I don’t understand this: context switching takes microseconds, I/O latencies are typically in the millisecond range. I’d think thread overhead would be negligible in an I/O-bound application (especially if you take steps to reduce the amount of memory per thread)
The important distinction is between operation latency and operation rate. Modern I/O devices are highly concurrent and support massive throughput. A device can have millisecond latency while still executing an operation every microsecond. In these cases, the operation latency doesn't matter, your thread has to handle events at the rate the device executes operations. If it is a million operations per second then from the perspective of the thread you have a microsecond to handle each operation. Context switch throughput is much lower by comparison.
In these types of systems, you may issue a thousand concurrent I/O operations before the first I/O operation returns a result. Threads don't wait for the first operation to finish, they keep a deep pipeline of I/O operations in flight concurrently so that they always have something to do.

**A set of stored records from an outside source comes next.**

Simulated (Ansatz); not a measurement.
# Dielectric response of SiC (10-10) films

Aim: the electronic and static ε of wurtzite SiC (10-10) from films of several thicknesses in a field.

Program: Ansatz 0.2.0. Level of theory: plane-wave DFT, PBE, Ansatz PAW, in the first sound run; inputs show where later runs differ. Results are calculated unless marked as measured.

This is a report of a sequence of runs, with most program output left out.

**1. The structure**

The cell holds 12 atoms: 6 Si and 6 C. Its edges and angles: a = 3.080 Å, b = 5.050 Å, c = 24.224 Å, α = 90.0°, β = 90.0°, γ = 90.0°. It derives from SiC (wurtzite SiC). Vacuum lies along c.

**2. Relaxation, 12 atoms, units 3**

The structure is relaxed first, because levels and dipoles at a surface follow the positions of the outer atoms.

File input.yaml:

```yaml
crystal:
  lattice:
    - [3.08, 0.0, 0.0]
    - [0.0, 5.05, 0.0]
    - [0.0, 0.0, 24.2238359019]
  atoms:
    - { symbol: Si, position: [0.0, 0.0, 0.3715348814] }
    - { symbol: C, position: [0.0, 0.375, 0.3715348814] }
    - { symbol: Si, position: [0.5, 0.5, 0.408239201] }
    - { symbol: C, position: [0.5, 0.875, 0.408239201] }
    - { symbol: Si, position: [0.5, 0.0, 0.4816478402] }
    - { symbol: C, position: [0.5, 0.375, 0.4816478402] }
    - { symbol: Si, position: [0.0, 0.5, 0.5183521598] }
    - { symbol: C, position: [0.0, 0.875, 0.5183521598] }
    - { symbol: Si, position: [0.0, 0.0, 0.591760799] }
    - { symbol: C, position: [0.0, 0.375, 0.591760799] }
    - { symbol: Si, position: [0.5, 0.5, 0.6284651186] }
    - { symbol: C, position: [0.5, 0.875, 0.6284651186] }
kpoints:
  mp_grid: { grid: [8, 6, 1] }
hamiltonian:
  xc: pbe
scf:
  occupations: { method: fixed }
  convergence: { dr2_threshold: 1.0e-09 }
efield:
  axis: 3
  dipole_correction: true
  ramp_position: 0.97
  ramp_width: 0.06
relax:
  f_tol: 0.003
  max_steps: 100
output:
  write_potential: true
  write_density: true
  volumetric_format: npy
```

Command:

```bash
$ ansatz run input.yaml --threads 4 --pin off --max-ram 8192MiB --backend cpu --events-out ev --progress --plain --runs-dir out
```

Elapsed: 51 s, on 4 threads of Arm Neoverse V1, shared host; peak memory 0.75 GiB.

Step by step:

> Modern I/O devices are highly concurrent and support massive throughput. A device can have millisecond latency while still executing an operation every microsecond. In these cases, the operation latency doesn't matter, your thread has to handle events at the rate the device executes operations.
This is true for some applications, like an OLAP database or similar. It’s not true for the typical user-facing app where you want to finish requests as soon as possible because a user is waiting and every millisecond costs you money.